The AC voltage detection unit 15 detects a peak value of AC voltage on the AC input side of the converter 11. The peak value of an AC voltage is √2 times the effective value of the AC voltage. The peak value of AC voltage detected by the AC voltage detection unit 15 is sent to the leakage current detection unit 16.
The leakage current detection unit 16 detects an occurrence of leakage current caused by driving the motor, based on the value of DC voltage detected by the DC voltage detection unit 14 and the peak value of AC voltage detected by the AC voltage detection unit 15. More specifically, the leakage current detection unit 16 includes a calculation unit 21 configured to calculate the difference between the value of DC voltage detected by the DC voltage detection unit 14 and the peak value of AC voltage detected by the AC voltage detection unit 15. The leakage current detection unit 16 detects an occurrence of leakage current, based on the difference between the value of DC voltage and the peak value of AC voltage calculated by the calculation unit 21. The processing for detecting leakage current by the leakage current detection unit 16 will be described in detail later.

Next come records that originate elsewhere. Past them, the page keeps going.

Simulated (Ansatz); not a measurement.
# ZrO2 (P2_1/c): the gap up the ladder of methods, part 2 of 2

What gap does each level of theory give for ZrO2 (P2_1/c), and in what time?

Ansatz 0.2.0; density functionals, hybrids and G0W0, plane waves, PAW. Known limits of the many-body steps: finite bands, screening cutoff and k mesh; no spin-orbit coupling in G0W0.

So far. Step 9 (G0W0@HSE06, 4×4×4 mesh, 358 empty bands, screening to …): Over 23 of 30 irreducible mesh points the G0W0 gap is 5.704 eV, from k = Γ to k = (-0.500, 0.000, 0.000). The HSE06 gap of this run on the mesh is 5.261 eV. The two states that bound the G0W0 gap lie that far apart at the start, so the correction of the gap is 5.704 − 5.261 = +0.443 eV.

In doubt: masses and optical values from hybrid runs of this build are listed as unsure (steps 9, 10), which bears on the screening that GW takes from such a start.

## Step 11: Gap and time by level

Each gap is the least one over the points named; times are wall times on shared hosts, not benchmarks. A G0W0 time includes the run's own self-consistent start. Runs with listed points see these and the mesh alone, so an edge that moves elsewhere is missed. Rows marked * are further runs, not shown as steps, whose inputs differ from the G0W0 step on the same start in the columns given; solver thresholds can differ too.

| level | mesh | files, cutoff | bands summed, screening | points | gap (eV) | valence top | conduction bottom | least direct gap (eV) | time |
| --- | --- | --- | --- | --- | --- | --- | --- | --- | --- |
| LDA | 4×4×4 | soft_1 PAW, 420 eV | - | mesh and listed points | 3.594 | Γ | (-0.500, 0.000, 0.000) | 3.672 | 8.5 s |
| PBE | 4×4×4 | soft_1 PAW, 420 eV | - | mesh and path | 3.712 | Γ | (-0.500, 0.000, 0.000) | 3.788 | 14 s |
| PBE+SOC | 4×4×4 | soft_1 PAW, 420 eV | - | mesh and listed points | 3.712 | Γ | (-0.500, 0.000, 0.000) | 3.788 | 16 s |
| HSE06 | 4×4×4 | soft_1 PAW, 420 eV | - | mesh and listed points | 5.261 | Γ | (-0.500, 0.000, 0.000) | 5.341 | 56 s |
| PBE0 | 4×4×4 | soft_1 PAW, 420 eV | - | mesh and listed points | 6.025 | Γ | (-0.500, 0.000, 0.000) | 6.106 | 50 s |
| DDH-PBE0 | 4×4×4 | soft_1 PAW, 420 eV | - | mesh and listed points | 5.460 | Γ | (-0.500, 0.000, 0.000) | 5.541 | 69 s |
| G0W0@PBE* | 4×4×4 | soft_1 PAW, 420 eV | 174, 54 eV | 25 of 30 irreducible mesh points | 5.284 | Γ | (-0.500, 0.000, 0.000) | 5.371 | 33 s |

When the leakage current detection unit 16 has detected an occurrence of leakage current caused by driving the motor, the notification unit 17 notifies the user of the detection of leakage current. The notification unit 17 may be, for example, a display device of a personal computer, a mobile terminal, a touch panel, or the like or a display device mounted to a numerical control apparatus (not illustrated) provided in the motor drive apparatus 1. For example, information indicating that “a leakage current (that would cause a malfunction or damage) has occurred” or “no leakage current (that would cause a malfunction or damage) has occurred” is displayed on the display device in letters or pictures. Further, for example, the notification unit 17 may be realized as an audio device producing sound such as a speaker, a buzzer, or chimes and, for example, the audio device may be caused to produce sound when “a leakage current (that would cause a malfunction or damage) has occurred” and to produce no particular sound when “no leakage current (that would cause a malfunction or damage) has occurred”. Further, the notification unit 17 may print information on a sheet of paper or the like by using a printer; for example, information indicating that “a leakage current (that would cause a malfunction or damage) has occurred” may be displayed with the time when the leakage current occurred. Further still, the notification unit 17 may be realized by combining these means as appropriate. In addition, data on the detection result outputted by the leakage current detection unit 16 may be stored in a storage device and further utilized for other purposes.
The detection result by the leakage current detection unit 16 allows the user of the motor drive apparatus 1 to learn easily and accurately the state of the occurrence of leakage current. For example, the user who has learned that “a leakage current (that would cause a malfunction or damage) has occurred” by means of the notification unit 17 can, for example, carry out an alteration in the design such as replacing a cable connected to the motor 2 or a cable connecting the AC power supply 3 with the motor drive apparatus 1 with a thicker cable. Further, a noise absorption circuit (not illustrated) may be provided in the motor drive apparatus 1 for absorbing noise generated on the AC input side of the converter 11 (i.e., between the AC power supply 3 and the converter 11). The user who has learned that “a leakage current (that would cause a malfunction or damage) has occurred” by means of the notification unit 17 can also carry out an alteration in the design such as replacing this noise absorption circuit with one having different noise absorption characteristics.
The above-described DC voltage detection unit 14, the AC voltage detection unit 15, the leakage current detection unit 16, and the notification unit 17 may be realized, for example, by a software program or a combination of electronic circuits of various kinds and a software program. When, for example, these units are realized by a software program, the above-described functions of these units are realized by causing a computer to operate in accordance with the software program or by causing the arithmetic processing unit provided in a numerical control apparatus connected with the motor drive apparatus 1 to execute this software program. Alternatively, the DC voltage detection unit 14, the AC voltage detection unit 15, the leakage current detection unit 16, and the notification unit 17 may be realized by a semiconductor integrated circuit with a software program written therein to carry out the functions of these units.
Further, for example, when a plurality of motor drive apparatuses 1 are provided and the control systems of the motor drive apparatuses 1 are connected via a communication network, detection results by the leakage current detection units 16 of the motor drive apparatuses 1 may be shared in a cloud server.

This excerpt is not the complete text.